Thursday, November 15, 2012

Blessed Beyond.......

As I sit here typing this, I realize that I have lived in North Carolina for just over 3 and a half years.  It's tough to comprehend all that's taken place in nearly 4 years since moving from Pennsylvania.  To say that my life has been something like a roller-coaster during this time would not be far off, though it might be relatively cliche.  I never would have thought that when I felt God leading me to move that He would also eventually lead me to join a band called "Attalus", or that while in that band He would give me the chance to play shows with bands that I grew up listening to, which no doubt, were a big part of the reason I longed to play music in a band from the time I learned how to play guitar.

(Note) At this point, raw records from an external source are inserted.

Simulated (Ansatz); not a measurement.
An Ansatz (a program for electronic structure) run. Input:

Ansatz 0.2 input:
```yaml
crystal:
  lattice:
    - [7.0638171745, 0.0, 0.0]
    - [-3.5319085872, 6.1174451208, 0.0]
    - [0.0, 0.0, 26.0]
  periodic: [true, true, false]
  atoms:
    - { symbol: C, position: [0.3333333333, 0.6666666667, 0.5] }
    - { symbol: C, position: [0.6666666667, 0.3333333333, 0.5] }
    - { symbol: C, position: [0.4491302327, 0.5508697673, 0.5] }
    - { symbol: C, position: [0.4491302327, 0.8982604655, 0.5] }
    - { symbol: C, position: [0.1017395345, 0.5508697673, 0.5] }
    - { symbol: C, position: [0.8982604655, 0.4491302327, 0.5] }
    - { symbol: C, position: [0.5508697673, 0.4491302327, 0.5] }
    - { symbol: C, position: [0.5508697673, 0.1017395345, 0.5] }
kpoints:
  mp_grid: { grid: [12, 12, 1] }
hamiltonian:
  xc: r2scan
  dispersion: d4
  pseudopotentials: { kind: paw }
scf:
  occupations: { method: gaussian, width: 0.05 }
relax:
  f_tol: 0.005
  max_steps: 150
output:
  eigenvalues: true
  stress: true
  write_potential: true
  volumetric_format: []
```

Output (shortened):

I suppose I'm feeling nostalgic for a number of reasons.  Namely, last weekend I spent some time with my family at my brother-in-law's family's farm house in Harrisonburg, VA.  This is the third year that we have all met together for a weekend in November.  We were struck by the thought that the first year we were there, my dad was still working at BBC and praying about the possibility of getting back into a local church as a pastor.  That same year, I was still living in the Charlotte area and once a week would take care of my nephews, Chail and Rocky.  It's crazy how much they've both grown in 2 years' time.  Another reason, I would guess is the fact that I'm approaching my 28th birthday.  It seems the older I get the more I realize how little I truly know.  I don't mean for that to sound sad, depressing or that I'm looking for sympathy, so much as I am coming to a better understanding of the fact that anything and everything I have in this life is a blessing from God.

The simple truth is that the only thing I (we, really) deserve in this life, is the one thing that God has spared me from - an eternity separated from Him.  It's one of those things that just doesn't make any sense.  It can be explained and read over and over that God saves us because of His love for us, and I get that, but at times it can just be so difficult to get why He would even love us, especially enough to have His Son take on the death that we deserved.  The best I can make of it is that God has a specific purpose for my life, to honor and glorify Him and share His love and what He's done with others who don't know Him.

That is the reason that I've always wanted to be in a band.  To make music with the express purpose of reaching out to those who don't know Him and may have never heard the Gospel, while also encouraging those who do.  It is beyond humbling to me that God would allow me to be involved in Attalus.  I don't believe I can adequately describe how unworthy I often feel to have this opportunity.  To go one step even further, we are currently recording a "hymns/modern hymns/worship" album, the proceeds of which will go toward building Christian schools in Africa with the purpose of giving orphans a place to live, learn, and God-willing, come to know Christ.  That God would choose any of us to be able to help in such a way is hard for me to truly comprehend, but I am so thankful to be a part of it!

In closing, I just began studying the book of Philippians this week and was struck by chapter 1, verses 9-11 (I found it incredibly encouraging and challenging and decided to text it to a few of my friends and so I hope it will do the same for you):


And it is my prayer that your love may abound more and more, with knowledge and all discernment, so that you may approve what is excellent, and so be pure and blameless for the day of Christ, filled with the fruit of righteousness that comes through Jesus Christ, to the glory and praise of God.